Palestinian police carrying weapons despite Israel's banSenior Palestinian security officials informed Israel Defense Forces officers recently that they have authorized some of their men to carry guns, despite an Israeli prohibition on this.
The Palestinian officials apparently fear the response of the Al-Aqsa Martyrs Brigades, the Fatah's military wing, more than they fear Israel's reaction to noncompliance with the ban.
About a month ago, Defense Minister Shaul Mofaz agreed to the army's recommendation to enable a limited number of Palestinian policemen to carry revolvers in city centers, as part of an effort to enforce law and order there. However, the plan was suspended following strong objections from right-wing elements in Israel.
The IDF has continued to enforce the ban on bearing arms, and soldiers have been arresting Palestinians with weapons. Two policemen were arrested over the weekend for carrying Kalashnikov rifles, and several other similar incidents have occurred in recent weeks. In these cases, the policemen risked arrest and injury, because even soldiers who are not being shot at by armed Palestinian police are allowed to shoot at them. The policemen said they were willing to take the risk because without arms they would be helpless in dealing with militants.
The Palestinian security forces' desire to arm themselves in the West Bank strengthened during events during the last two months in Gaza, including the abduction of senior security officials at gunpoint by Fatah activists.

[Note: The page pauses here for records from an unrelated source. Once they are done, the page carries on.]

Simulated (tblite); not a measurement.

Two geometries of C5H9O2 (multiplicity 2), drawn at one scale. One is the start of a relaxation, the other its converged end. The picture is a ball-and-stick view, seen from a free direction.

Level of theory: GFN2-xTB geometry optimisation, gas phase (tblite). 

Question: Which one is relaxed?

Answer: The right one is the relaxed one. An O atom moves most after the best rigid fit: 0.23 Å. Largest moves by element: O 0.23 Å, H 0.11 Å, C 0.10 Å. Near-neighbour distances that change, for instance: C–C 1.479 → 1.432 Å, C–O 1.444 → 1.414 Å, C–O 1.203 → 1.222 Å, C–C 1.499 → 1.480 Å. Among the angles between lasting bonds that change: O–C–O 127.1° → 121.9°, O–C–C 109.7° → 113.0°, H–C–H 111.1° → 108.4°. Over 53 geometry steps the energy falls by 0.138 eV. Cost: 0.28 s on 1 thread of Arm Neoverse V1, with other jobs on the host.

A senior military source told Haaretz that the IDF was trying to avoid clashes with Palestinian Authority officials when armed policemen are discovered. For example, the army refrains from reacting to the presence of policemen bearing weapons near the Muqata, PA Chairman Yasser Arafat's headquarters.
A few weeks ago the IDF learned that 17 armed men were seen in a neighborhood in north Ramallah. It transpired that they were the bodyguards of former Gaza security chief Mohammed Dahlan, who had come to meet his one-time political partner, former prime minister Mahmoud Abbas. The IDF did not intervene.
Last week the Al-Aqsa Brigades disrupted studies at the American University near Jenin, protesting the arrest of a senior university official by the PA's intelligence forces. They prevented thousands of students from entering the campus.
The clash was a manifestation of the power struggle that is going on between the Brigades and the PA over control of the university. The university's employees published large ads in the Palestinian media calling on Arafat to step in and solve the dispute.
Meanwhile, the IDF and Shin Bet security services are concentrating their efforts on fighting the terror networks in Hebron, Jenin and Nablus. Despite the recent arrests of more than 100 Hamas activists near Hebron, the organization's activity has not been stopped.
Due to the Hamas network's high level of compartmentalization, Shin Bet interrogators have extracted very little information from the men it has caught. The organization's leaders, among them Imad Kawasmeh, in Hebron, have not been arrested yet. The IDF suspects that the group is preparing another suicide bombing, following the double suicide attack in Be'er Sheva at the end of August.
The IDF intends to post a regular reserve brigade on the southern seam line, in an attempt to block the open areas that enabled the terrorists' passage to Be'er Sheva, in the absence of a fence.
Yesterday the Palestinians organized large demonstrations against the construction of the separation barrier in the Shekef area, west of Hebron. Four Border Police and two demonstrated were slightly injured.
So far the IDF and Shin Bet's efforts in the northern West Bank have shown some success. The head of the Al-Aqsa Brigades in Jenin, Zakaria Zubeidi, announced last week that he intends to send a few suicide bombers to Israel, to avenge the killings of a number of militants.
The IDF deployed three more brigades in the West Bank during the Rosh Hashanah holiday in an attempt to thwart any potential terror attacks. This led to the arrest of a few men suspected of being involved in planning suicide bombings in recent days. However, warnings of terror attacks are still in effect, and it appears that the army will be expanding its activity in Jenin in the near future.